Ilán Valdés’s photographic practice is a constellation of experimental methods, philosophical inquiry, and emotional portraiture. It is less about capturing an image and more about refracting it – breaking it open to reveal what lies beneath the surface. His work is informed by both analog processes and digital manipulation, often incorporating polarizing lenses, layered transparencies, and sculptural elements to create photographs that shift with the light and resist static interpretation.
Series like LÁTEX explore constructed identity through co-created portraits that disrupt traditional power dynamics between photographer and subject. In this long-term project, he used latex, fabric, masks, and prisms to fracture and reshape facial features, confronting viewers with the performativity of identity. His more recent series incorporate AI, thermal imaging, and scientific principles from optics to explore themes like queer futurity, emotional resonance, and sensory distortion. Ilán views photography as a tactile, temporal medium. Many of his pieces are printed on unconventional surfaces, displayed under glass with sculptural objects, or embedded within installation environments.
The photographic image becomes part of a larger narrative, refusing to be flattened into commodity. He frequently returns to questions of authorship, intimacy, and the ethics of viewing: What does it mean to look at someone? Who gets to control the gaze? And how can photographic practice resist consumption? His work has been exhibited in both solo and group shows, most notably Lumina and Espacio Gallery’s emerging artists program. His photography has also appeared in print and online editorials, and he continues to expand the scope of his practice through collaborations, residencies, and new media experimentation.
Upcoming photography projects include a study on the aesthetics of surveillance and privacy, combining street photography, AI facial mapping, and speculative fiction to question how the body is encoded and commodified in contemporary visual culture.
As an art director, Ilán brings together narrative, atmosphere, and detail to create immersive visual experiences. His background in production design and visual storytelling gives him an intuitive sense for tone, pacing, and spatial harmony. He has worked across editorial, fashion, cultural programming, and digital media, shaping everything from short films to printed publications to large-scale exhibitions. Ilán’s approach to art direction is holistic: he considers not just aesthetics but also emotion, accessibility, and sustainability. He is known for crafting environments that evoke curiosity, intimacy, or reflection – using light, texture, and symbolism to guide viewer experience.

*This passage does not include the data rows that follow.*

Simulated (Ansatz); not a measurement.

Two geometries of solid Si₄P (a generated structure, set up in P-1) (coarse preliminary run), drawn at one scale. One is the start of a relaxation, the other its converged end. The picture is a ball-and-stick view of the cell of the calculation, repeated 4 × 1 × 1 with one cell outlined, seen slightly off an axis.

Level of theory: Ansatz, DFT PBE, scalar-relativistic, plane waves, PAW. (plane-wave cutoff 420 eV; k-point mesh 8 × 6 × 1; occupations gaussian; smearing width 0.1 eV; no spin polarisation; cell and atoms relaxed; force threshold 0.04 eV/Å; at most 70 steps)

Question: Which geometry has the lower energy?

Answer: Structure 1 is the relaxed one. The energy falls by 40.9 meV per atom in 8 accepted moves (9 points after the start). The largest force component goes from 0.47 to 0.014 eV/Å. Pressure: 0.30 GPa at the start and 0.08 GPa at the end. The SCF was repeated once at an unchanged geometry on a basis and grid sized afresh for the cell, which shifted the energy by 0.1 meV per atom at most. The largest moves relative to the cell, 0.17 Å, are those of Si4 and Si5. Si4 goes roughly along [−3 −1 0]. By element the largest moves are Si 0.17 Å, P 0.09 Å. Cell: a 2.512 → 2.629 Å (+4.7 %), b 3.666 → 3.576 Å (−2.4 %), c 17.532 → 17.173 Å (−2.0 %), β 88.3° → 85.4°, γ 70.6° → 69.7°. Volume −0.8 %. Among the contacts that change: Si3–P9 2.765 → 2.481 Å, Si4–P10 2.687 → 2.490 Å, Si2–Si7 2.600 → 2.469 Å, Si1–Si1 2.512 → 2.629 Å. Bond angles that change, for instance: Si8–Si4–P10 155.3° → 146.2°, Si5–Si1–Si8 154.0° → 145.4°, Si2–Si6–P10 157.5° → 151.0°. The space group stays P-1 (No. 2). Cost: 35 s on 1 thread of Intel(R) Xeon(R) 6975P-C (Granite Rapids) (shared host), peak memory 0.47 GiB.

Whether developing moodboards, directing shoots, curating an exhibition, or designing a brand identity, he maintains a coherent and resonant visual language. His collaborations include: Art direction for fashion and editorial campaigns with emerging designers Production design for independent films and music videos Spatial design for art exhibitions and interdisciplinary installations Visual strategy for social impact campaigns and community projects He excels in translating abstract concepts into tangible form, often working at the intersection of fiction and realism, chaos and structure.
Clients and collaborators value his precision, his poetic vision, and his commitment to meaningful aesthetics. He is especially interested in projects that disrupt dominant narratives, engage with underrepresented communities, or reimagine beauty in politically urgent ways. He is currently consulting on a transmedia storytelling project for a cultural foundation and co-directing a short film that blends fashion, movement, and speculative fiction.
Ilán’s painting process is rooted in gesture, erasure, and the material residue of emotion. His abstract works often begin with layering: of pigment, of meaning, of contradiction. He builds surfaces slowly, allowing time and friction to leave their mark. Paint is sometimes applied, sometimes removed, revealing the temporal labor embedded in each piece. He is interested in the non-verbal communication of texture – how a cracked layer of paint, a wrinkled canvas, or an uneven surface can hold as much affect as a face or a line of poetry. Influenced by artists like Lucio Fontana, Bram Bogart, and post-minimalist traditions, Ilán explores how absence can be a form of presence. Many of his pieces include voids, scorched patches, or scraped areas that mirror psychic ruptures. His color palette is often muted – earthy tones, skin-like pinks, ghostly whites – but occasionally ruptured by a vivid stroke or unexpected hue. In all cases, his paintings resist quick legibility. They require time, proximity, and a willingness to feel.
Ilán sees painting not as a retreat from conceptual work but as an extension of it. His canvases are sites of research and reflection, mirroring themes from his photographic and sculptural practice, using light as a primal element. Many paintings emerge from the same conceptual spine as his installation work, acting as meditative anchors for more ephemeral pieces. They have been shown both independently and alongside his other media, offering viewers a slower, more intimate encounter with his world.